Sometimes a confluence of events causes me to reflect upon my life. What follows are a few of my reflections.
I attended a university retirement reception Thursday. The room was bursting at the seams with the gentleman’s friends and colleagues—including myself. He has been much lauded throughout his long career—and deservedly so. And he still has much of his life left to live, but he wants to do it on his own terms. He wants to pursue his artwork, travel the world, and spend more of his time with his family. I will remember his warm smiles and his can do attitude. I also have several decades of service and contributions made in my department. Yet, I still feel young and can’t envision retiring yet—even if I could afford to in the future. I enjoy my work with and for our students and my colleagues.

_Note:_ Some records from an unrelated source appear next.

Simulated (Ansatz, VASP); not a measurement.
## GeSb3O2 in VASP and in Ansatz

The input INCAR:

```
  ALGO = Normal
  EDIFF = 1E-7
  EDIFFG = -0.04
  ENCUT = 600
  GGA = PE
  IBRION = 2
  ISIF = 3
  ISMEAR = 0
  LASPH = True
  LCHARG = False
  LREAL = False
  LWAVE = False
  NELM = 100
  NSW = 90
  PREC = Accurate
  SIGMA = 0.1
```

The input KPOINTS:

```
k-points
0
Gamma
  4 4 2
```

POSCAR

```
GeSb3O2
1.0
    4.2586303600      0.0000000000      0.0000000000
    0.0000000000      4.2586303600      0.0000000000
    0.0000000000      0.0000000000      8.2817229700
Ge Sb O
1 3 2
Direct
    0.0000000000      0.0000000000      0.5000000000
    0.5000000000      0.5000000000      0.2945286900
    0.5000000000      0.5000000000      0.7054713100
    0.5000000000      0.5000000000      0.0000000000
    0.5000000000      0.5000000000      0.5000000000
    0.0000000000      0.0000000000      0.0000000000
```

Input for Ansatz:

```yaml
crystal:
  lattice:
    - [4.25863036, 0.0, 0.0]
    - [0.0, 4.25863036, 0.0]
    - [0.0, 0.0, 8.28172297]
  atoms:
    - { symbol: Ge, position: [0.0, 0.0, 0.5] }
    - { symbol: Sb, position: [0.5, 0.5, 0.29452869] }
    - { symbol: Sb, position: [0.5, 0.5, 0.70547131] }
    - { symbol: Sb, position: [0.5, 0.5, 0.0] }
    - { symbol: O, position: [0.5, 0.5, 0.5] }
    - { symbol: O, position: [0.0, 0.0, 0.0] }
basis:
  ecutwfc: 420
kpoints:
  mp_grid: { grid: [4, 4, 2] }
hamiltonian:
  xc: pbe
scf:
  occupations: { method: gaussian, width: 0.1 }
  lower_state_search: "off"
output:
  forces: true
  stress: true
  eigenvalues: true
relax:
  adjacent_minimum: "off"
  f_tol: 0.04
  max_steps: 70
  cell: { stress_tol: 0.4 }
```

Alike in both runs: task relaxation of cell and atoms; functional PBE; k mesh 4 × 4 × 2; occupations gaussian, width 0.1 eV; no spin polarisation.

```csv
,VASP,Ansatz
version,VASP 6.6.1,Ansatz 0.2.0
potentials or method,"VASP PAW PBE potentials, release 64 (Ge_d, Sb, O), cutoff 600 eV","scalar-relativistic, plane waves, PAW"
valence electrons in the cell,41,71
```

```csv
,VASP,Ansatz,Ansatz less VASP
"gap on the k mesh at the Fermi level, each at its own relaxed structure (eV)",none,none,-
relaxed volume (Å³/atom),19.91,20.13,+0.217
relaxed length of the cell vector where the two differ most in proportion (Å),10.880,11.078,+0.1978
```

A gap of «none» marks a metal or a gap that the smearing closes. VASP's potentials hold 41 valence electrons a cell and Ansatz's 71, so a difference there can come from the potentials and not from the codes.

Recently, I was invited to Chair the committee for a community organization’s education award scholarship. I have served on that committee since winning one of those award scholarships several years ago when I was studying for my doctorate. I’m ABD, but finishing seems out of reach for me with other demands upon my time—some of those demands are of my own creation, and imagination with my fiction writings, rather than doing academic writings. You see, my dream changed to being a storyteller. Yet, I can help others with their own education or recareering goals via this committee. So I accepted the task of being the committee Chair. I have chaired various committees over the years, so it is not a daunting task for me. And hopefully, I can aid in making the award application review process less painful for the committee—so we can focus on the joy of helping six to ten women with their pursuing their dreams.
Both of the previous examples were career or community service related. And like the retiree, I also aspire to goals beyond my career/job and community spheres. I write stories, doodle graphics, blog, and chat with new found friends around the world. And that talented and handsome British fella Richard Armitage–below as Sir Guy of Gisborne on this Guy Day Friday in a masterful painting by Yennefer Ice (thanks for link from Teresa A!) that captures the actor’s portrayal of his character’s anguished soul–is certainly a big part of that. And all of this is personally satisfying to me.
But where I live in my heart—day to day—involves three flesh and blood, corporeal beings. Two of them are furry—our doggies. With our little girl doggie helping me with my exercises by laying her head on my stomach for added resistance. Ha! She just wants to be with me. And if my focus is not entirely on her, it can at least be partially on her. Our older male doggie is more taciturn—wanting love and attention in small doses. Once he reaches his fill, he steps away and returns to his cushion. He used to be my couch companion when we first adopted him. But now at 55 pounds, our male doggie has ceded that right to our smaller 23 pound girl doggie—albeit grudgingly.
However, of course, my true heart lives with and for my husband. After almost 28 years as a couple—26 of them married—we have perfected the art of the everyday of our lives. Well, maybe not perfect, but it works. That is, until something doesn’t work—like our master bathroom light fixtures and my counter side’s electrical outlet (update, at least my electrical outlet is also now working). They just went pffft Thursday. Since my husband’s bathroom counter side electrical outlet on a different bathroom wall still works, it must be that the lights are on a different circuit. But no amount of circuit breaker flipping seems to get the light fixtures working. So, we will have to call an electrician—in a couple of weeks after we get our tax refund. Until then, we’ll adapt to using natural light—and wishing that we hadn’t taken out the bathroom skylight in our home’s design plans, because I didn’t want Google Earth to get an eyeful. Ha!
And it may sound crazy, but even with electrical issue annoyances, we are blessed. We love each other and we are best friends. He is tall and can change ceiling light bulbs without a ladder. I am short and demanding. Ha! We mostly agree on issues, or we eventually convince the other that he was wrong and I was right. *wink*
With regard to world issues, neither my hubby nor I are too concerned that the Anglican Communion threw their toys out the cot, and decided that our American Episcopal Church as a body politic couldn’t play in their sandbox for three years—because they label our church’s inclusivity on the issue of universal marriage access for committed and loving couples as being not “uniform” and not “conforming” to their practices. To that I say, we have our own sandbox—formed over 240 years ago. So there. *raspberry*
Yet as my age advances, I have a greater sense of my own mortality. Will I live 38 more years to 94 as a recently deceased family friend did? My grandmother lived to a little beyond that when she died 34 years ago today. And with people my own age or a dozen years beyond that age dying, I want to savor every moment of my life—being present as my life unfolds with the good and the annoying, with less of the latter please. I have few regrets, and those that remain are consigned to a bin labeled Not in My Power.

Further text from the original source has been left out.